And the additional fancy download csv for clone stats:


locust custom ui csv download


And just like that you have hacked Locust.



Now is not basic load testing tool anymore, is a powerful framework fully customizable to test the sh*t out of your application.



Scaling Out: Terraform + AWS EC2


But... that is not the whole story. I assume that you, dear reader, being a seasoned DevOps, have already spotted the bottleneck. Yes, indeed, your laptop! Even for basic load testing, running from a single machine will generate a bottleneck at some point. Now consider that you are testing intense disk or network operations, running all from just a single machine won't give you real feedback, as you will be limited by that instance throughput. Luckily, Locust can be easily integrated with cloud resources. Azure, AWS, terraform, ec2, kubernetes, the possibilities are endless (as long as there is some sort of node-to-node communication).
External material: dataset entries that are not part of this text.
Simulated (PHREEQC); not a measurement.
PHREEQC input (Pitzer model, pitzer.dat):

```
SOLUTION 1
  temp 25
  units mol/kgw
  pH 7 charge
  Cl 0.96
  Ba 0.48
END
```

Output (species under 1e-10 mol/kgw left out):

Let's focus on a simple one: We are going to execute the above tests on a fleet on EC2 instances on AWS using terraform. The idea is to launch a controller (which will only host the UI, no test executions), and a fleet of worker nodes that will report back. Each worker node can run 1 or multiple users, and they all will run in parallel. So, if you want to check how your SCM will behave if 3000 developers clone a reopsitory at the same time, this will give you the answer.


Terraform


Again, the goal is to launch a controller, and a swarm of workers, make the workers report to the controller (on port 5557-5558), and make the controller to display all the information in the Web UI.


In this example code we will skip the basics of Terraform (AMI, Subnets, VPC, Route53, Certificates, etc) and just jump into the juice.


Security Group

One option is to create one SG for the controller and another for the workers, let them talk to each other and expose the controller SG for the Web UI. Or just one SG for all, and let it talk to itself.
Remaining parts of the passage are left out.